The mythology of the aborigine people of Australia and New Zealand may seem strange and alien to those of us who live in the Western world. The stories of these tribes are full of fantastical accounts of talking animals that help shape the land, earth that swallows people, mermaids that seduce men, and customs that we often don’t understand. But one figure out of this hubbub of primal, fascinating tribal tales stands out in people’s minds, its colourful scales and angry disposition causing wonder and fear at the same time – the Rainbow Snake. 

Throughout the vast area of Australia and New Zealand myths and stories often differ greatly, and figures who feature in one tribe’s myths will not be heard of in another’s. This is what makes the Rainbow Snake perhaps most extraordinary, for it is found in nearly every tribe – it is almost universal to aborigine thought. Although its appearance may differ slightly, it retains similar features and stories and one particular characteristic that remains the same throughout: it is a water spirit. 

The Rainbow Snake’s gender is not agreed upon. In some tribes it is clearly male and referred to as a ‘he’, such as in the Murinbata story of Ngalmin, a man who falls in love the Murinbungo – mermaid/siren women who are the daughters of the Rainbow Snake. In this tale the Rainbow Snake is referred to as the Murinbungo’s Father, and a jealous, over-protective one at that! In the end, the Rainbow Snake gets do angry with Ngalmin’s relentless pursuit of one of his daughters that he rises out of his home in the lake and swallows him whole. In other tribes, the Rainbow Snake is female – Yingarna, the serpent from who’s body flowed all life at the beginning of the Dreamtime (Rembargna tribe) is described as a mother and female. Yet still in other tribes, the Rainbow Serpent can be both genders or is not gendered at all, and given this (and other characteristics which will be described later) we can guess that it really doesn’t matter as to whether the Rainbow Serpent is a ‘Goddess’ or a ‘God.’ 

The concept of the Rainbow Snake as a water spirit is found in many forms. Sometimes it is simply a guardian of a sacred pool or lake that will attack and bring ill health and bad fortune if the sacred place is not correctly respected. Most tribes in the Kimberleys have Rainbow Serpents like this – calling them Wandjinas or Wanambis. In this case, the Wanambis are also children of THE Rainbow Snake – Ungud – and they helped create the world in the Dreamtime.

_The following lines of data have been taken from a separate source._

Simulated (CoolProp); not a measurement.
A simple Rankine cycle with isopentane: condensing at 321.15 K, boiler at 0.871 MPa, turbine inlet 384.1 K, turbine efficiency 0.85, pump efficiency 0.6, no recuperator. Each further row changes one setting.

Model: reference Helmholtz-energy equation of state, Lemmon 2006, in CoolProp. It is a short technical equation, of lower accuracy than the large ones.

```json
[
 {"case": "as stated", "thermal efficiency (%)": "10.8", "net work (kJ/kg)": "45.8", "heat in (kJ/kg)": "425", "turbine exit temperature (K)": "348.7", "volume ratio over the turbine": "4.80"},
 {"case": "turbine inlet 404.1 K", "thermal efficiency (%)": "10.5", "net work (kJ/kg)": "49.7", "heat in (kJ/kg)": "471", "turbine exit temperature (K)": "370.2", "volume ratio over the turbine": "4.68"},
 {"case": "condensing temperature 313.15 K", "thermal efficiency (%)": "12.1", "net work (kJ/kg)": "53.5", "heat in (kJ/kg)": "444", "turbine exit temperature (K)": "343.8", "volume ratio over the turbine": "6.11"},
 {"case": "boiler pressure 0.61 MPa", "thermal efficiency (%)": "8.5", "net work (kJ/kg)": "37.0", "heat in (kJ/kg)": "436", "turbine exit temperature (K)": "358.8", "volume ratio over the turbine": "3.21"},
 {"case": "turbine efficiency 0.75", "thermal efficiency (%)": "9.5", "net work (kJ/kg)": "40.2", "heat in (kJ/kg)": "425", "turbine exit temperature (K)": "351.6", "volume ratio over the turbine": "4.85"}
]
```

At other times the Rainbow Snake is a much more powerful water spirit – it is the rain itself, the storm, the flood, the life-giving water from the sky. Its rain is vital to life, yet water also has a powerfully destructive side that the Aborigine tribes of Australia were all too aware of. It has been theorized that the dozens of stories of humans being swallowed by the Rainbow Serpent – found throughout Australia and New Zealand – are metaphorical accounts of people being swallowed by flood waters or being drowned in lakes and pools. Always, the Rainbow Serpent in these tales is given a reason to swallow the humans – although this reason can be as slight as a woman’s menstrual blood dripping on the soil by the sacred lake, or somebody breaking a taboo about eating certain food. Even the smell of burning food has been known to rouse the Serpent from its resting place and anger it, thus incurring its wrath (which may just have been a scare-tale to make women cook better food!) In such cases, it is shown that the Rainbow Snake holds no respect for people, nor does it have a code of morality: it acts only as its nature dictates, often being a blind destructive force. But in the same way as rain it also creates: it creates the world, births many children, brings fertility to the land and humans, and is often associated with the Aborigine soul itself. (In the Kimberleys, Aborigines believe that each person has a sacred pool from which their soul came, and that this is linked to the Wanambis that guard the pools.) 

In this sense the Rainbow Snake bears a striking resemblance to the Native American kachina, Kokopelli – the oldest figure found in rock carvings almost 3000 years old throughout the southwestern United States. Kokopelli is also a water ‘spirit’, and he traditionally dances and plays his phallic flute in order to bring rain to fertilize the land. He is also associated with the fertility of humans. Interestingly, many people have associated the shape of the Rainbow Snake with the phallus as well, and this is backed up by some Aborigine rituals where the phallus is associated with the Rainbow Snake’s productive aspects. 

The ferocity with which the Rainbow Snake guards and defends its sacred pools, and the reverence with which it was – and still is – thought of by Aborigine tribes, indicates that it is a primal force in nature rather than a ‘God’ in the sense that many people in the Western world today would think of it. It follows only its natural inclinations – whether they be anger, lust, compassion, or creation – and its dynamic, raw energy with which it fertilizes the land and creates the world gives to the element of water associations that are not usually thought of in modern Pagan thought. Often, water is seen as passive, reflective, deep, emotional, and spiritual, and is symbolized by the ever-receiving Chalice or womb of the Goddess. But here, in the motif of the Rainbow Snake, we see water as the Cosmic Phallus of active, dynamic creation – of fertility, of the rawest, most primal part of life. Here water is dangerous, destructive, creative, blind, unfeeling and magical: just like the Rainbow Snake in its many forms.

For Further Reading:
  • Aborigine Dreaming by James Cowan. Thorsons, 1992.
  • Aboriginal Myths – Tales of the Dreamtime by A. W. Reed, Reed New Holland 2002.
  • Aboriginal Tales of Australia by A. W. Reed, Reed New Holland 1998.
  • The Rainbow Serpent by Charles E. Hulley, New Holland Publishers 1999.

Kim Huggens is a 21-year old eclectic Pagan who is currently studying MA Religious Studies at Cardiff University. She completed a BA Philosophy degree in June 2005, and is dead proud of it because her mother always told her she’d get a degree in arguing. 

Having an avid interest in mythology, Kim enjoys studying the religion and culture of various peoples around the world and from the past – she is currently interested in Aborigine and Vodou deities, as well as having a life-long love of the Celtic and Norse pantheons. Kim is also in the process of co-creating a Tarot deck that explores the many male deities, heroes, and legendary figures from around the world through the Tart archetypes. For more information see www.godtarot.com.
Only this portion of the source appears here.